Investment Advisory

We have developed an investment advice service built around the needs of our clients, serving private, HNW and corporate clients. A distinctive element of our offer is our innovative pricing policy. We offer tranparent, institutional-style pricing, designed to align interests and keep total costs competitive in comparison to typical retail pricing, thus, enabling us to significantly improve profit margins by up to 10% on the bottom line.

We aim to deliver competitive, risk-adjusted returns, through a disciplined advisory process.. We operate primarily on a fee-based model (management/advisory fees), aligning our incentives with client outcomes.

Our approach to investing is based on a risk-based diversification strategy. We offer guidance across three indicative risk profiles – Conservative, Moderate, and Aggressive. and tailor recommendations to each client's objectives and constraints.

To provide advice that is suitable for each client, we collect relevant financial information, assess investment objectives, consider investment knowledge and experience, and evaluate the investor profile. Additionally, we use a MiFID II suitability assessment to design an appropriate investment plan for our clients.

Our dedication to our client’s satisfaction and success is central to our investment advisory service. We strive to deliver advice tailored to each client's financial situation and risk appetite.

Main Investment Strategy

We provide independent, fee-based Investment Advisory to U/HNW clients. Client assets remain in custody with the regulated depository/custodian of their choice, in selected developed market jurisdictions.

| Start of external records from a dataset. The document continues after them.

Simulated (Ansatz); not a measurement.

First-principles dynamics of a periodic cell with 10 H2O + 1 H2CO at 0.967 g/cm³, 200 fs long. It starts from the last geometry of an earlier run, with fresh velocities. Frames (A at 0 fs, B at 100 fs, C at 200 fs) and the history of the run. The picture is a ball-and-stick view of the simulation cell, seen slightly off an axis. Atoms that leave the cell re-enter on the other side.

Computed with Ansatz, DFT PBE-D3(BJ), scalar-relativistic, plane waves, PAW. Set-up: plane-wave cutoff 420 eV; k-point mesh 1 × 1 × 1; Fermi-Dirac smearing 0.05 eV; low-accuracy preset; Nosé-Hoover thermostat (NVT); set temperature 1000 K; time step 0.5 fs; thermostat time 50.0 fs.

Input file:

Clients receive personalized portfolio advice, aligned with their individual investment profile, goals, liquidity needs, time horizon and constraints.

Portfolio construction emphasizes diversification, risk budgeting, and capital preservation, aiming for an absolute-return orientation across market cycles (without guaranteeing results). Where appropriate and permitted, we may consider solutions beyond traditional long-only exposures. .

We strongly believe that investment performance must always be based on prudent risk- management: position sizing, predefined exit rules, and systematic review of underperformers. We avoid undisciplined “buy-and-forget” behavior and refrain from market-timing claims.

We advocate the old investment adage of “cut your losses short and let your profits run”, i.e. We follow the discipline of limiting losses and letting winners compound, within a controlled risk framework.